ForwardDiff.jl Scalar indexing error when computing Jacobian with a `CUDA.CuArray`

Consider the following minimal reproducible example:

using CUDA, ForwardDiff
x = cu(ones(3))
f(x) = x.^2
ForwardDiff.jacobian(f, x)

Result on ForwardDiff 1.0.0:

julia> ForwardDiff.jacobian(f, x)
3×3 CuArray{Float32, 2, CUDA.DeviceMemory}:
 2.0  0.0  0.0
 0.0  2.0  0.0
 0.0  0.0  2.0

which is obviously correct.

On ForwardDiff 1.0.1:

ERROR: Scalar indexing is disallowed.
Invocation of getindex resulted in scalar indexing of a GPU array.
This is typically caused by calling an iterating implementation of a method.
Such implementations *do not* execute on the GPU, but very slowly on the CPU,
and therefore should be avoided.

If you want to allow scalar iteration, use `allowscalar` or `@allowscalar`
to enable scalar iteration globally or for the operations in question.
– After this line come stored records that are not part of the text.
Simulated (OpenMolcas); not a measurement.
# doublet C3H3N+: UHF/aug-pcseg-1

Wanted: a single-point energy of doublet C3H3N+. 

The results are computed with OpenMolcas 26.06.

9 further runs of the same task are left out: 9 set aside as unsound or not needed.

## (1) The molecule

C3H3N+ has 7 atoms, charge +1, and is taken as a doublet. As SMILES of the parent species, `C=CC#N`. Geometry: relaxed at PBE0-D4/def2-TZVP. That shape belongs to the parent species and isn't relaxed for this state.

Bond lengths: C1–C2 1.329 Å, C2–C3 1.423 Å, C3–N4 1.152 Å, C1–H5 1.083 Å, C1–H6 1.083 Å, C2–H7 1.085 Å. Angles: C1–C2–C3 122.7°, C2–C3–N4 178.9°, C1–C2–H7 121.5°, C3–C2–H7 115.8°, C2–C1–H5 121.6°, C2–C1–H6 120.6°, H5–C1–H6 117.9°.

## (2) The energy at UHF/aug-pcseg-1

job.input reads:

Issue introduced in: https://github.com/JuliaDiff/ForwardDiff.jl/pull/739

Aug 08 '25 11:08 thomvet

Unfortunate but it is challenging to not accidentally break GPU support as long as it is completely untested - currently the package does not run a single test on a GPU, and I'm not even sure if there's any official claim regarding GPU compatibility in the docs.

For the issue here, two approaches seem possible: 1) Use a non-iterating fallback 2) Add overloads for GPU arrays

Aug 08 '25 11:08 devmotion

I agree with your points that it's not guaranteed to work with CuArrays anywhere and hence not having testing on it is a consequence. Anyhow, I would be happy to try and help.

But how?

Since the iterating functions were introduced for matrices with a special structure (diagonal etc.), maybe a non-iterating fallback is the logical implementation here (essentially revert to state before on non-diagonal matrices)?
Are GPU tests desirable? If yes, I could start adding a few basic tests in a PR.

Aug 08 '25 12:08 thomvet

Referencing https://github.com/JuliaDiff/ForwardDiff.jl/pull/634 here as well (performance impact of broadcasting vs. loops on Arrays).

Aug 08 '25 13:08 thomvet